Essentially we just need something that can process every point, triangle, and fragment therein (or alternatively, for the more modern “Recursive Ray Casting” algorithm, every output pixel) simultaneously.
Interestingly as transistors got smaller and faster GPUs got simpler, in contrast to CPUs.
But first how do processors work more generally? There are four main components:
- “Registers” store data being processed now.
- “ALUs” (Arithmatic-Logic Units) apply common operations (here floating point vector arithmatic, especially multiply-add/sum) to those registers.
- “CUs” (Control Units) fetches and decodes the processor’s instructions.
- And “cache” partially addresses the bottleneck on RAM by storing the most recently accessed data. Smaller caches are faster but less useful.
So how do you build a circuit to process multiple items simultaneously? You stuff it full of ALUs!
You have multiple have multiple register “banks” (storing a particular item) per ALU, multiple ALUs per “L1d” cache, multiple L1d caches per CU (& L2 cache), & multiple control units per GPU.
Then add a cache hierarchy (smaller caches read from bigger caches) not just for more performance but also parallelism. Covering up the latency by having ALUs constantly switch between different items.
The catch with this design is that by having numerous ALUs share a single CU, that CU can only follow a branch if all the ALUs agree that branch should be taken (which it would have to implement for the sake of loops). Otherwise the ALUs need to be responsible for deciding whether an individual instruction applies to it.
There’s no callstack, so no recursion is allowed. And certainly no function pointers!
I’d implement this by having opcodes specify a conditional mask on a special register.
That about covers what I learnt at Uni, but let me extrapolate further.
- How are data items allocated to the ALUs?
- How does the GPU transition between processing points to triangles to fragments?
- How is data read out of the GPU? How does it handle multiple fragments being on the same pixel?
The cheapest way to allocate initial jobs to ALUs would probably be to give each ALU a unique ID for it to fetch the relevant data.
To split tasks like in the transition from triangle culling to fragment shading I’d start by populating some internal registers before toggling a latch altering which physical registers are considered internal. Once that overflows it could consult per ALU atomic queues the most cache-local first. If that’s still not enough I’d incorporate a loop into this operation’s microcode or firmware.

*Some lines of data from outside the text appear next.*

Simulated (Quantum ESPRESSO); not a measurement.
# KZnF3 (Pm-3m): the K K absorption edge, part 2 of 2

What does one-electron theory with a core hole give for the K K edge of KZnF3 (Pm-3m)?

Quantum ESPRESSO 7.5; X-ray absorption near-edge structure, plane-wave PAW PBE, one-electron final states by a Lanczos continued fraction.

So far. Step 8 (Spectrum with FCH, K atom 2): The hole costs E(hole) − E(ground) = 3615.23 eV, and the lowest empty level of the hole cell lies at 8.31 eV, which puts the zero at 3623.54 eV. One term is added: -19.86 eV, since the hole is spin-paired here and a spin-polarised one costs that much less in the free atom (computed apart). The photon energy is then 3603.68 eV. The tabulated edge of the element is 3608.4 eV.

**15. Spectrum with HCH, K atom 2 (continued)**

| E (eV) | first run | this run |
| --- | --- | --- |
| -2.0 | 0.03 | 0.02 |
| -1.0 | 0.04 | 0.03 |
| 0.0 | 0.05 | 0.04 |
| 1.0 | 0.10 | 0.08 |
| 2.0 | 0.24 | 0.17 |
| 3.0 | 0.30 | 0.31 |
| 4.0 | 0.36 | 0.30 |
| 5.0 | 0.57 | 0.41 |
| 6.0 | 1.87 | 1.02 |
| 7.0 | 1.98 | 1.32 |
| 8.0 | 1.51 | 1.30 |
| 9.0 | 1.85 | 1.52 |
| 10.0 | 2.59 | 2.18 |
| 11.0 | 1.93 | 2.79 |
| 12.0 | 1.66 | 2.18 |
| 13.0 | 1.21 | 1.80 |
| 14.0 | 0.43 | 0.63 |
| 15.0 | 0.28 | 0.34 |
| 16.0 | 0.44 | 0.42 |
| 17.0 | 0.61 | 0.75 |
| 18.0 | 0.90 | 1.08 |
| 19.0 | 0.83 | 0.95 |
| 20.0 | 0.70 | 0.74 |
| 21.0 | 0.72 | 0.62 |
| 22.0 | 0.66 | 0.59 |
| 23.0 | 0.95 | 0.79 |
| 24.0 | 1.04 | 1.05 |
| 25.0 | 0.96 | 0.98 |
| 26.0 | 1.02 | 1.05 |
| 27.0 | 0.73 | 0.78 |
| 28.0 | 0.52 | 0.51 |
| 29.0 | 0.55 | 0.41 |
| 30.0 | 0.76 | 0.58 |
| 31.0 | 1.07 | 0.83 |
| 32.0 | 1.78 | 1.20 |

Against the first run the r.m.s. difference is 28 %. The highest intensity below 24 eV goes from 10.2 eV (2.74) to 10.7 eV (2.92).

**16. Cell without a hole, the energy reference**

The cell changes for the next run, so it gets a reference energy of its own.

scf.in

The cheapest way to transition from processing a 3D model’s points to it’s triangles is probably to start with the triangles. At the very least you could then iterate over each of those points and process them. You could even cache computational results within the cache hierarchy, hoping that the 2 subsequent iterations don’t have any data needing to be freshly computed. This’d incur some duplicate computation, but cache bandwidth is probably the more limited resource.
Operating independantly the GPU’s ALUs do have some idea of which fragments it should discard (even before allocating that work) and can optimistically blend the computed onto the background. But those pixels need to be written to RAM in Y-then-X order.
It’s conceivable that the ALUs could order their own items if it temporarily switched to a different control-unit, but to sort results from multiple ALUs I’d perform atomic writes trying to minimize the number of different directions the cache-hierarchy is pulled whilst hoping direct memory access conflicts are rare. Each cacheline can keep a couple bits of read-write lock state, whilst the memory reads would need to loop anyways in case there’s greater than expected latency.
While I’m at it, let me say that I’d probably design a GPU’s ALUs to consist primarily of a integer vector add/sum circuit, leaving the control-unit to split floating point operations into smaller micro-ops. For a minor performance hit this should allow stuffing many more ALUs into the GPU, but it probably doesn’t make much of a difference.
Fixed Pipeline GPUs
Fore more-indepth discussion see: A Trip Through the Graphics Pipeline 2011
Before we could stuff enough transistors into a GPU that it can process every vertex, triangle, then “fragment” pixel simultaneously we had to rely on hardcoding this Depth Buffering algorithm & optimizing for sheer throughput.
Assembling multiply-adders into the formulas for matrix transforms, shading, triangle culling, interpolation, texturing, depth-testing, & blending is straightforward. As is associating such a multiply-adder with a control-unit to allow graphics devs to swap in their own logic.
This leaves the transitions between phases for discussion, & unfortunately that’s where tradesecrets lie. So this is mostly (others’) educated guesses.
There needs to be a circuit dispatching incoming vertices possibly with RAM-buffering & maybe GPU-side generation.
To transition from vertices to triangles a table (defaulting to incrementing sequence) listing vertex indices making up each triangle is tracked in the GPU to be matched against each processed vertex. Once all have been matched for a triangle its dispatched to the triangle culling phase. That strategy would limit the number of triangles that can be rendered in each batch, but I have seen Mesa3D code subverting such constraints. NOTE: PlayStation1 barely had a vertex processing unit!
Once triangles have been culled GPUs split them up into the tiles (sized to match cache sizes, & presumably prioritizing upper-left since that’s sent out first) they cover. Necessitating a many-to-many dispatch circuit.
Concurrency occurs within each tile, including interpolation. The GPU stores images in RAM as sequences of tiles.
The main throughput challenge in this “fragment shading” phase is fetching values from a texture image in graphics-RAM. So GPUs have long that time by proceding to the next tile & fetching its pixel from the texture image.
Finally we need to take those tiles & combine them into the output image! Or if you’re the PlayStation1 you do a naive RAM write, relying on the CPU to sort triangles from back to front.
Combining these tiles into an output image shouldn’t require much more than a concurrent memory cache. With a choice of logic to combine the old & new tiles. Presumably there’d a performance win in delaying writes in case more data to blend/depthtest in will follow up soon.
Certainly adding more depthtests earlier on would conserve computation thus improving throughput!